Michigan's real estate market 'somewhat jittery,' experts say

Detroit is still a bargain

By Gary Gosselin

Dolan Media Newswires

If you're looking for office space in Michigan, it is still a buyer's market. But if you're looking for sales transactions, things are a bit slow for now.

Sommers Schwartz PC moved late December from the Southfield Town Center to One Towne Square, also in Southfield. Despite the complete upheaval of the office in December, the move was more than worth it, said Joseph Bourgon, the firm's managing partner.

"That space was designed 25 years ago when lawyers were practicing differently, and we would have had to gut our old space to refit or redo," he said. "Occupancy levels are down and rents are down, and this gave us a good opportunity to modernize and locate all on one floor. It's looking like occupancy rates are starting to go up, but it is still a good time to get new property."

Detroit is still a true bargain, said Kelly Burris of Ann Arbor, managing partner at the newly opened Detroit office of IP firm Brinks Hofer Gilson & Lione.

They just opened at 300 River Place Drive--in the same building as the new U.S. Patent & Trademark Office satellite branch--and Burris said she couldn't be happier.

"We really needed to be close to the patent office; the business model is to best serve our clients by being on site, and we have conference rooms and open offices where visiting attorneys from our other offices can come in, and we have a specific business model here in Detroit," she said.

The price was right, too, she said, especially comparing costs to the suburbs, and the amenities for the cost-- the Detroit River is just outside their front door--are outstanding for any location.

"I would absolutely tell other people who want to come down here to come, but I want to grab as much business as I can," she said, only half-joking. "I'm hearing that other law firms are looking in this building, I would not be surprised if other IP firms moved into building or the next building over. I've experienced nothing but a warm and welcome down here and I'm really happy here. It is a great place and the rent is [cheap]."

It's a tough time for landlords, and these are still tough business conditions, Bourgon said, noting what's tough for landlords is better for tenants, saying you can't stay put forever.

"In our case [the move] was worth it. It is difficult. In law firm life in December, trying to figure compensation, plus holidays and then throw in a move," he said. "The long nights and stress of the move are distant memories. It never pays to make decisions on what's better on the short run, and for us, this decision was clear."

Birmingham real estate attorney John Gaber said he's seeing that a lot of clients are getting much better deals than they had with older leases.

"Because of that, the activity level is pretty brisk on the leasing side," Gaber said. "Since you still have a substantial amount of inventory, you will continue to see a lot of that."

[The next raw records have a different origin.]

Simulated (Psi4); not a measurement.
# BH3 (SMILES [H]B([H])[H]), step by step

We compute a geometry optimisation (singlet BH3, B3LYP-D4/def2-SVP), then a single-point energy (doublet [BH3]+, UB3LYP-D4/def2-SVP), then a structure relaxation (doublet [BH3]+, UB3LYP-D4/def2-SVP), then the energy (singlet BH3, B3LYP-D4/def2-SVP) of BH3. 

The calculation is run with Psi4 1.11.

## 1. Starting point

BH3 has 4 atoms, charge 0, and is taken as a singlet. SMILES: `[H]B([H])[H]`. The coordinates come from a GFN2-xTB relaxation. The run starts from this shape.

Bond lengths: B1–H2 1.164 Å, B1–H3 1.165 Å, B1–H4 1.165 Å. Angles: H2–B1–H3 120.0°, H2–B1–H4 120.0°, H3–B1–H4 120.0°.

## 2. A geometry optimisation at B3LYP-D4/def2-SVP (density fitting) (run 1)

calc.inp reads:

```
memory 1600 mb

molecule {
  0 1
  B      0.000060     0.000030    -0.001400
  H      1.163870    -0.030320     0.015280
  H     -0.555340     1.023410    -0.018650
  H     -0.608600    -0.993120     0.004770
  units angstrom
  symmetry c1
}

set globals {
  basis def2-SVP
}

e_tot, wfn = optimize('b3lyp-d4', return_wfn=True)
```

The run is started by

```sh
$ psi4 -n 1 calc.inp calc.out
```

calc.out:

Miller, Johnson, Snell & Cummiskey PLC moved from its historic downtown Kalamazoo office to a new office, also downtown, at the Radisson Plaza Hotel & Suites building.

"Our lease happened to be up, and clearly, anybody looking for commercial office space has found the market favorable, so we found no shortage of space in Kalamazoo," said Chief Operating Officer Betsy Raymond. "And we had 10 available properties that met our needs and were in the central business district--and, yes, we were able to improve the economics of our lease."

The Radisson offered an upgrade in technology with WiFi throughout the building, and videoconferencing abilities and wiring for all the technology. And it is a 24-hour facility, so there is security and maintenance, for instance, always at the ready, she said.

Real estate attorneys are steady, Gaber said, but are not expecting any big upticks in the market any time soon.

"What it will take is that the general [economic] recovery will have to continue and general development will have to improve to see much activity," he said. "People are shuffling around and not building or buying much; we're seeing fast food and seeing individual companies build for themselves, but beyond that, not much."

He said the credit markets still aren't where they were five or six years ago, and while there are more credit sources out there now, lending is still limited in a somewhat jittery market.

"As the economy in Michigan continues to recover, it's going to create a demand for space, but I don't see any spark that's going to create instant demand," Gaber said. "Over the past few years, the job of real estate professional has gotten more challenging; it requires more creativity. I think it's going to be a long, gradual increase in real estate; a lot of the indicators are positive, but it's going to continue to be a slow recovery process."